The Burj Dubai: Standing Tallest
Officially outgrowing the competition as the tallest building in the world, the Burj Dubai reflects a colossal landmark, representing humankind’s highest architectural achievement yet.
When the Romans built the Colosseum, they used unprecedented engineering techniques that were revolutionary for their time. Parts of the massive structure pose scores of questions about how it was built, after leaving behind nothing but stone and mystery. The same can be said about the ancient Egyptian pyramids and St. Peter’s Basilica in the Vatican. Today, a variety of experts admit they can’t figure out how human beings put together many of the world’s structural masterpieces. It seems history does repeat itself every millennia or so, as humankind builds something extraordinary. And it’s happening again, in Dubai.
Figuring out how the Burj Dubai was built can be left up to whatever distant civilization inherits Earth. As for here and now, we can relish in the remarkable details of what makes up the world’s tallest structure – and it’s a fascinating story. Twice as tall as the Empire State building, the Burj Dubai can be seen by the naked eye from 95 kilometres away. It’s a testament to the tropical city’s ever-expanding infrastructure, which looked like an empty desert just 20 years ago. At over 800 metres or half a mile high, the building employs some of the most advanced engineering techniques known to man.

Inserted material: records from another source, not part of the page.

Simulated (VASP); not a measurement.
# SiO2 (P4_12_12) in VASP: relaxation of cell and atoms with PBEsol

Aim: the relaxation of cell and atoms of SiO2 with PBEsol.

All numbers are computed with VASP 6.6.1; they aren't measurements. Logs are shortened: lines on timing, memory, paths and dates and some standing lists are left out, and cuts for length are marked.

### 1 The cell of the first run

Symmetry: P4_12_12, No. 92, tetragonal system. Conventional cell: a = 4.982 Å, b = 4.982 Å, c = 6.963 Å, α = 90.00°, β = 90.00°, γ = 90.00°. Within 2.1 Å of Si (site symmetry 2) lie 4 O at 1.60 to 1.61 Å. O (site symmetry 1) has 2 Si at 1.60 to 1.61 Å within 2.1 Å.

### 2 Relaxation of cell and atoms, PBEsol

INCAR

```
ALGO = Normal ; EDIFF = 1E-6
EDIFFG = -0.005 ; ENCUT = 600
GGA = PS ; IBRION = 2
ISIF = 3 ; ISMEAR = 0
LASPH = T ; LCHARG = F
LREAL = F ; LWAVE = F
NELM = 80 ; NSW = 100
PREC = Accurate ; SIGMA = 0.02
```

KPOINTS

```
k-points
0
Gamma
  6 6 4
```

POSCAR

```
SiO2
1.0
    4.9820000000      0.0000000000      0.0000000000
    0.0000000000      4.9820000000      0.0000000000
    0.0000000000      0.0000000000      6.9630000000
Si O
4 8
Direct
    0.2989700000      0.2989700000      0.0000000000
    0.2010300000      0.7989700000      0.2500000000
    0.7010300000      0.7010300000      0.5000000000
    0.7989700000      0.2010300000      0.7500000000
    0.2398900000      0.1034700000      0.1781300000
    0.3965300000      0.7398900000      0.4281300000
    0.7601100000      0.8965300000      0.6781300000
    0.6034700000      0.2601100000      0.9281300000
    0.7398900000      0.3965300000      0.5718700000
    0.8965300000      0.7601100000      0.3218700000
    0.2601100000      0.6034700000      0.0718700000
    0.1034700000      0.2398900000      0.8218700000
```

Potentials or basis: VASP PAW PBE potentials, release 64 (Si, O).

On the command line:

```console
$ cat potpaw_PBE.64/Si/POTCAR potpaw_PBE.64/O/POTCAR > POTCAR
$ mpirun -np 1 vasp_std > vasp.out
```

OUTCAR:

When Dubai ruler Mohammed bin Rashid Al Maktoum backed the project in 2003, the architectural contract went to Skidmore, Owings and Merill (SOM). Known for famous designs such as the Sears Tower in Chicago and the Jin Mao Building in Shanghai, the company has a reputation for crafting the intricate. “These buildings are like Swiss watches – everything matters,” says Bill Baker, SOM senior partner and structural engineer for the Burj Dubai. His design solved the higher-you-go problem, which suggests that construction is increasingly complicated as skyscrapers become taller.
Baker’s creation of the buttressed core is what allows the Burj Dubai to reach peaking heights. “It’s very good for torsion because it keeps the building from twisting in the wind,” he explains. Three wings shaped like the desert flower Hymenocallis surround the core and make up the base of the building. As the core keeps the wings in place, the tower rises and decreases in mass in an upward-spiralling pattern. It’s something that pleased the building’s developers, who continuously changed the design by asking Baker to make the Burj Dubai taller. Although new heights meant going back to the drawing board each time, Baker didn’t loose confidence. “I could come up with a design for a building that’s a mile high,” he admits. “The only question would be the cost factor and the elevators, which could be a bit of a challenge because of pressure change.”
When it comes to the Burj Dubai’s elevators, there will be no shortage. A total of 56 double-deck cabs carry 42 people at a time. They are among the globe’s fastest, travelling at 40 km/h and programmed for controlled evacuation in emergencies. The spire maintenance elevator, located inside the narrow rod at the top of the building, is the highest in the world. And when you’re up that high, things can get a little
scary – especially for the window washers. Their exterior elevators, or cleaning cradles, are permanently installed machines that are parked in garages on levels 40, 73, and 109. The machines use mechanical arms to literally reach out and wash the building. Of course the job takes some time, requiring six to eight weeks in normal weather.
Another structural work of art is the tower’s curtain wall, costing over $100 million alone. Over 27 acres of glass and metal cover the exterior of the Burj Dubai, equal to the surface area of 25 football fields. After being tested in a Canadian artificial wind tunnel, the windows are proven to withstand winds up to 75 km/h. “We designed the building to resist storms that happen less often than once in a thousand years,” Baker says, whose wind tests changed the Burj Dubai’s form and position. “It led us to reshape the building, and actually turn it 180 degrees. We found that the wind was statistically less likely to come from a certain direction.” And bad weather isn’t the only thing the building can endure. The thin layer of metal covering the windows acts as a form of sunscreen, deflecting solar heat and ultraviolet radiation.
Even more impressive, the Burj Dubai is built with state-of-the-art, high-performance concrete. It’s made up of over five times the amount of concrete used for Toronto’s CN Tower or the equivalent to a sidewalk 1,900 km long. And because of scorching Dubai temperatures, it uses a unique recipe. “You’re worrying about pouring concrete in the middle of the summer because it generates heat when it dries,” Baker explains. “So when we poured the foundation, we added ice to the mix to avoid boiling the water in there.” The building’s geographical location is another reason the Burj Dubai is so safe. “The closer you are to the equator, the slower the wind speeds, as long as you’re not on a coast getting typhoons.”
When the Burj Dubai is completed later this year, its first 37 floors will boast a luxurious Giorgio Armani hotel. Guests who plan on staying a little longer can move into one of the skyscraper’s 700 private condos, although finding vacancy might be a little tough since the million-dollar apartments sold out within eight hours after going on sale. Whether you’re looking to start a business on the remaining commercialized floors or plan a lavish getaway, the Burj Dubai remains humankind’s tallest achievement yet. It’s fair to say even the Romans would be impressed with this architectural crown jewel.